More specifically, we’ll put the functions in a logic module.

Repository Pattern

We’ll introduce the Repository pattern, a simplifying abstraction over data storage, allowing us to decouple our model layer from the data layer.

This is a pretty interesting pattern. Separating the storage layer and decoupling even more, and then doing dependency inversion so that the Repository calls the domain model. We can do that. But should we? The authors aren’t sure either, saying it’s a lot of work in Django’s case, and that it may be good if you plan on migrating away from Django. Which brings me to the following post.

For example: in general, people don’t often swap out their data access layer without also doing other massive rewrites. And in Django-based applications it’s even less likely to try to swap out the ORM without other huge code changes happening at the same time, because the Django ORM is probably the single most tightly-integrated component of the entire framework — if you stop using it, you’re throwing away so much other stuff that “why are we even still using Django” becomes a really significant question.
https://www.b-list.org/weblog/2020/mar/16/no-service

That is, if you get to the point of replacing the Django ORM, you may have bigger problems…

The other advantage is being able to unit test things with a mock DB more easily, which doesn’t seem like a big deal IMO.

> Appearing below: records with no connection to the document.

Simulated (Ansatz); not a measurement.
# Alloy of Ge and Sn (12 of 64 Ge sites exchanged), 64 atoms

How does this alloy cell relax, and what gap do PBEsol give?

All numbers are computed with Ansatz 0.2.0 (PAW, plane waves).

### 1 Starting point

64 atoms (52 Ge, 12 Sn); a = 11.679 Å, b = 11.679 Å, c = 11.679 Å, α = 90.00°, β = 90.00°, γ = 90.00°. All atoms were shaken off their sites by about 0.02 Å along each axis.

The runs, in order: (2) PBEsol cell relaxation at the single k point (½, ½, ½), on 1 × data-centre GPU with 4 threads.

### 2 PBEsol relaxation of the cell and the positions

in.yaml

Other than that, the dependency inversion is super cool, but I don’t see enough reason to add another abstraction layer to hide away the main storage of the system. If it was a secondary storage though, it would make a lot more sense. So I’m skipping this pattern.

Service Layer

It often makes sense to split out a service layer, sometimes called an orchestration layer or a use-case layer.

This pattern is another interesting separation of concerns. From what I understand, this is where we connect the business logic to the technical aspects. This interacts with the Repository (the (ORM) model in our case), does validation, calls domain functions. Seems like a nice straightforward addition to our project.

If only this pattern wasn’t considered harmful by Django people though…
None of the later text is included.